This story appeared in the Lancaster Sunday News, written by Pat Johnson
The day Ron Hevener called to announce the birth of Naja, he was as excited as any new father. To Hevener, Naja’s birth was evidence of just one more miracle in the unfolding events of Nahgua – a horse that Hevener says he saved “in the nick of time.”
Hevener has told his story often. He loves to tell it and has had it published in many horse magazines.
“All I did was follow a hunch,” Hevener, says. On an impulse, he attended the Monday horse sale at the New Holland Sales Stables several years ago. “I grew up with horses, but had been living in the city and had no time for a horse. I can’t tell you why, but I remembered the horse sale and just decided to go to it.”
He describes the sale as “A place where hundreds of horse traders gather on Mondays in a bizarre mixture of cowboy hats, English riding boots and Amish suspenders, buying and selling horses and horse paraphernalia of all kinds.”
He looked over the horse, from his long, elegant, arched neck to his flaring nostrils, from his shoulders to his tail. Then he saw it – a red slash of crayon through a sales tag on the stallion’s rump. “My heart sank,” he says. “He’d already been sold.” But Hevener, not one to give up on love so easily, looked for someone to question about this horse.
In the dusty sales arena, Hevener found only one man, but he was the right man. “He knew which horse I meant and took me into the office, checked the day’s sales records and told me that the magnificent Bay had been sold to the horsekillers. “Do you want to save him?” the man asked Hevener.
Without stopping to think of cost, convenience or any practical matters, Hevener said yes. “It was one of those times when feelings overcome logic, and the heart makes up the mind.”
When told the price, Hevener discovered that “What it took to save this fascinating stallion was exactly the amount I had with me. It’s all just like it was meant to be,” he says with an engaging smile. “There was a connection between us. I feel that connection even more today.”
As Hevener finalized the transaction and turned back to his horse, he saw someone leading the stallion away and loading him into the slaughterhouse truck.
In less than a minute, Hevener and the sales barn representative had the stallion in another stall. “They let me keep him at the sales stable for about a week,” Hevener says. “They couldn’t have been more helpful. At that time I was living in a major city (Philadelphia) and had no place to keep a horse, no tack, nothing.” After a week, the stallion – now called Nahgua – was moved to a stall at the Quentin Riding Club in Lebanon County, Pennsylvania.
Hevener realized that this was not your ordinary horse. While still living in Philadelphia, he enlisted the efforts of Jim Benedict of the Arabian Horse Registry Special Investigations Division in Colorado.
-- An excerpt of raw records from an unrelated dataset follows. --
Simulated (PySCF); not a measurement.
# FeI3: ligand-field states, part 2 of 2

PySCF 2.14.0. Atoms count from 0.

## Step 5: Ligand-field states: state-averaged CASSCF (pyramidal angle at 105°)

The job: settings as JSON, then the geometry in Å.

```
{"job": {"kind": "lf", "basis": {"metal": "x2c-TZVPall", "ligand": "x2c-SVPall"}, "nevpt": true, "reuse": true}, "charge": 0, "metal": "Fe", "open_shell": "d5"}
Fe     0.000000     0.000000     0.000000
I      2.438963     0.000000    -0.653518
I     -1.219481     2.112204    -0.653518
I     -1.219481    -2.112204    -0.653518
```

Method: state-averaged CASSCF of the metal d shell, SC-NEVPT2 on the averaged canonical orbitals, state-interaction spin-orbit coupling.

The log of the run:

It took two years of searching, but it was worth it, he says. “Unknowingly, I had found one of the few Arabians who are not only successful race winners, but halter champions (show horses) as well.”
Nahgua raced under the name “Nugui El Khamsin” and as a 3 year old was Michigan’s Arab Colt of the Year. As the owner of a prized racehorse, Hevener was suddenly part of Arabian racing. “It was time to start a new lifestyle away from the city.”
And, in a sense, he said, perhaps Nahgua was looking out for him. “The night I moved, I avoided a random shooting and double murder outside my apartment.
Nahgua is now registered as an Arabian Race Cup sire.
“The Arabian racing scene fills my life with expectation and healthy, competitive activity. At a time when many of my peers are melting away into dull and boring couch potatoes, I look forward to Nahgua’s sons and daughters building an American horseracing dynasty.”